Competitive athlete and Paralympic snowboarder Monster Mike Shultz lost his leg in 2008 in a snowmobile race. As soon as he could walk on his first prosthesis, he started looking for prosthetic equipment that would allow him to get back on his bike and snowmobile—and he couldn’t find any.
Undeterred and passionate about building and creating things with his hands, Monster Mike decided to build himself a better leg on his own. Energized by his decision to solve his own problem, Mike worked on designs for a month before starting to build them in his workshop.
Fast-forward to the Beijing 2022 Paralympics, and 26 athletes from 11 different countries used equipment Monster Mike built in his shop. For him, helping fellow adaptive athletes is much bigger than his own personal performance. He’s also partnered with Intel to use Intel® 3DAT (3D Athlete Tracking) technology to advance his goal.
Initially developed for the 2020 Summer Olympics in Tokyo, 3DAT generates 2D and 3D information about how an athlete moves, using data from one or multiple cameras. That information helps Monster Mike and other adaptive athletes get the most performance from their adaptive devices. It enables him to compare two different prostheses he uses, allowing him to overlay visual representations of the mechanics of cycling, squatting, and lifting to discover minute differences that can improve his performance.
With multiple protheses that he uses to train and compete, being able to compare them is extremely valuable for him. Monster Mike is also using Intel® 3DAT to compare his mechanics as an adaptive athlete to those of an able-bodied athlete. This gives him insight to what he can do to better tune his prostheses and enhance his performance overall.
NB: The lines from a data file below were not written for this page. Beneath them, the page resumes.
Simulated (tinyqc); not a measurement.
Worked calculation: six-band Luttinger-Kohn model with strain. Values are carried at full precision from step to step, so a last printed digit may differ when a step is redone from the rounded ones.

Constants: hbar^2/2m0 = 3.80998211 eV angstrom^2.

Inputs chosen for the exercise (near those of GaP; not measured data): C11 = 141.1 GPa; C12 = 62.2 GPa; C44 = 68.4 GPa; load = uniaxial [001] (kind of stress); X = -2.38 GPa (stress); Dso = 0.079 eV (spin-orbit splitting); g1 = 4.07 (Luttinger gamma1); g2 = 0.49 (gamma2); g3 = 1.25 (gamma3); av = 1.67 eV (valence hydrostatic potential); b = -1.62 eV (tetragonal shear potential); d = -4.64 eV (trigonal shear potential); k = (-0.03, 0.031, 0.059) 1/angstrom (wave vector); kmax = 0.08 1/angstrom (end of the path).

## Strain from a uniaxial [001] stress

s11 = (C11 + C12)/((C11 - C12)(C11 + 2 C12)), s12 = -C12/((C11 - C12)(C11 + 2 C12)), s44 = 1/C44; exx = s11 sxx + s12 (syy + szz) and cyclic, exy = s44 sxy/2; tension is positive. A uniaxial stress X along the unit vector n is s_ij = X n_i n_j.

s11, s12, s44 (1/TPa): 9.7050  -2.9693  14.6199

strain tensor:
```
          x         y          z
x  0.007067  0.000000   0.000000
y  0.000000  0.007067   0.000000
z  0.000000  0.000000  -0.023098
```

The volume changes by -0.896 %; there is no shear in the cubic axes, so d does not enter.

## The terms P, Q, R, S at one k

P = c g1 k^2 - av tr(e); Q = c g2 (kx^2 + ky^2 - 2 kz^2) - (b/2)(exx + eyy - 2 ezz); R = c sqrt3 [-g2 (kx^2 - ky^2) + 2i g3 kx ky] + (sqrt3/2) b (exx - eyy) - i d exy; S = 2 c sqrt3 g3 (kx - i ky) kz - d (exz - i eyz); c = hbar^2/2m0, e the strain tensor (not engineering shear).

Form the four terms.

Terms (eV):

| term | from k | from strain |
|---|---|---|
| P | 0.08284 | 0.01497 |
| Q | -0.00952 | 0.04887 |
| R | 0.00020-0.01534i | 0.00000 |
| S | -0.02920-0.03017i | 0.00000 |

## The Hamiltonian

3DAT also allows Monster Mike to measure precisely what joint angles were different and what type of movement patterns exist between all of his different movements and what the able-bodied person did.
Monster Mike’s ultimate goal is to eliminate any difference in the performances of adaptive and able-bodied athletes, and the goal gets closer as he improves his technology and adaptive athletes continue to push boundaries at the Paralympics and in other adaptive sports.